By the time Ageia released their product, we were a year or two after Half-Life 2. A game that built it's game on interacting with its physics engine more than any game that implemented PhysX aside of techdemos, and it ran fine with a single core CPU and a budget graphics card.

HL2 physics were pretty basic. A few years later, you had games like Ghost Recon: Advanced Warfighter, Mirror's Edge and the Batman Arkham series, all of which used PhysX to create some effects that are impressive even today.

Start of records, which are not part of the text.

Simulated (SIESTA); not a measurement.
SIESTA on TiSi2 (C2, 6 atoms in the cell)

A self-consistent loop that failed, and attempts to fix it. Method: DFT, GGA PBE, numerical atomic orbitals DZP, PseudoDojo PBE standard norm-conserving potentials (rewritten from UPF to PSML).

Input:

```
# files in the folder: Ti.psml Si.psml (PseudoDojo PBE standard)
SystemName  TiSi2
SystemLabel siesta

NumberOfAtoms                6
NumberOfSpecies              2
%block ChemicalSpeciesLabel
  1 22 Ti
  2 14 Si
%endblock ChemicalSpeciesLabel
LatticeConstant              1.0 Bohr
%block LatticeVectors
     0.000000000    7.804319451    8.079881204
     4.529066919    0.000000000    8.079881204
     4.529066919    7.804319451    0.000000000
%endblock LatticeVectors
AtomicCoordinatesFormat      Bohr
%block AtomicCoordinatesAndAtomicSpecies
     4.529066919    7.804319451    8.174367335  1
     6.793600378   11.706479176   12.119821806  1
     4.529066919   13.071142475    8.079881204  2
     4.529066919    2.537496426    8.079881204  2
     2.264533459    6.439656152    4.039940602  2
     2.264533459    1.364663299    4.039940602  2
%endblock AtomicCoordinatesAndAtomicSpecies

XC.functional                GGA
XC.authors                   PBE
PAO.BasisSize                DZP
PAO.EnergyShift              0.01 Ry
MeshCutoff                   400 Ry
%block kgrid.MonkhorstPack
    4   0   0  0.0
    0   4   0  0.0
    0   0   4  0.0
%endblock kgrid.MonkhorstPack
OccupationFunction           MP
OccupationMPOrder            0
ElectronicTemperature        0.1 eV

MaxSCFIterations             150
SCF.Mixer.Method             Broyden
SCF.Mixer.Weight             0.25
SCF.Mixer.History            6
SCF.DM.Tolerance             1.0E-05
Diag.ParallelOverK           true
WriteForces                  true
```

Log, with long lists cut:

Last year, there was a big uproar because Nvidia removed 32-bit PhysX support from their RTX 5000 series, which made some of those games crawl even on a Ryzen 9800X3D, when using the CPU for rendering the effects. They eventually released a fix or wrapper which allowed this to work on their latest GPUs. Before that fix, the difference was huge, as shown in this video.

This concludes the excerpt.